Top tier art collectors and consultants along with curators and civic leaders converged on the Windy City for the inaugural EXPO CHICAGO, the International Exposition of Contemporary/Modern Art and Design staged late last month at Navy Pier's cavernous Festival Hall. While the city has long been an art destination what with the Art Institute of Chicago and its Renzo Piano-designed Modern Wing, the Museum of Contemporary Art and the Anish Kapoor reflective "Cloud" sculpture centering Millennium Park, this new fair with 120 leading international galleries positions Chicago into an entirely new and far more prominent realm.
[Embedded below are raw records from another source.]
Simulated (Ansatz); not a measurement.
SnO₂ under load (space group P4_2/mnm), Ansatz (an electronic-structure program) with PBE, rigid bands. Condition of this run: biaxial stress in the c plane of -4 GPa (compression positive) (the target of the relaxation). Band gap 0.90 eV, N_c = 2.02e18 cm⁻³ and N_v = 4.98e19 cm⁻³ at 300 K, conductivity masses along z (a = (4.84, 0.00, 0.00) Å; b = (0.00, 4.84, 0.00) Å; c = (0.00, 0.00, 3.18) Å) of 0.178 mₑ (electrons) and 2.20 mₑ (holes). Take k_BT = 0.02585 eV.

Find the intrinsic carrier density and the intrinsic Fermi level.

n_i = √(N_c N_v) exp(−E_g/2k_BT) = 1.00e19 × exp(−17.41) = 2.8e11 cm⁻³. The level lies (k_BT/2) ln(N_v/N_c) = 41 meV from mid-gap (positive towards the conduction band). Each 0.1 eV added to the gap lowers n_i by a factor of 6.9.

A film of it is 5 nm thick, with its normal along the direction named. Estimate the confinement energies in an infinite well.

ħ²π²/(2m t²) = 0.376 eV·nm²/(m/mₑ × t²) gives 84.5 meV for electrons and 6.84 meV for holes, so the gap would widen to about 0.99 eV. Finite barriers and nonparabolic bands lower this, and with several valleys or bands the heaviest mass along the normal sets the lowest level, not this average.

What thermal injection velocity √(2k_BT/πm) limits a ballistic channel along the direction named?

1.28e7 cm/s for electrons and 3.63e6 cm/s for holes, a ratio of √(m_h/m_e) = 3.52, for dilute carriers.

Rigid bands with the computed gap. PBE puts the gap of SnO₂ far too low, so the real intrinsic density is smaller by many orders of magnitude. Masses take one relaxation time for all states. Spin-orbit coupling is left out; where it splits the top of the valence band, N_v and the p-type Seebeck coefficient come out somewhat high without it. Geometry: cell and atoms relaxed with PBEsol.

"The journey for the fair began in June 2011 and now Chicago stands where it should be in the global art world," according to Tony Karman, EXPO CHICAGO President and fair director.
Madeleine Grynsztejn, Pritzker Director of the Museum of Contemporary Art, Chicago, EXPO CHICAGO Founder and Director Tony Karman, and Chicago Mayor Rahm Emanuel.
New York Social Diary took in the innovative four-day fair and its superb holdings. Distinguishing the fair is the distinctive design by Jeanne Gang, who heads up Studio Gang Architects. A MacArthur Fellow "genius" award winner and designer of the 82-story Aqua Tower, the tallest skyscraper designed by a woman, Gang was inspired by the urban grid of Chicago and patterned the floor plan after the city streets making the fair easy to navigate.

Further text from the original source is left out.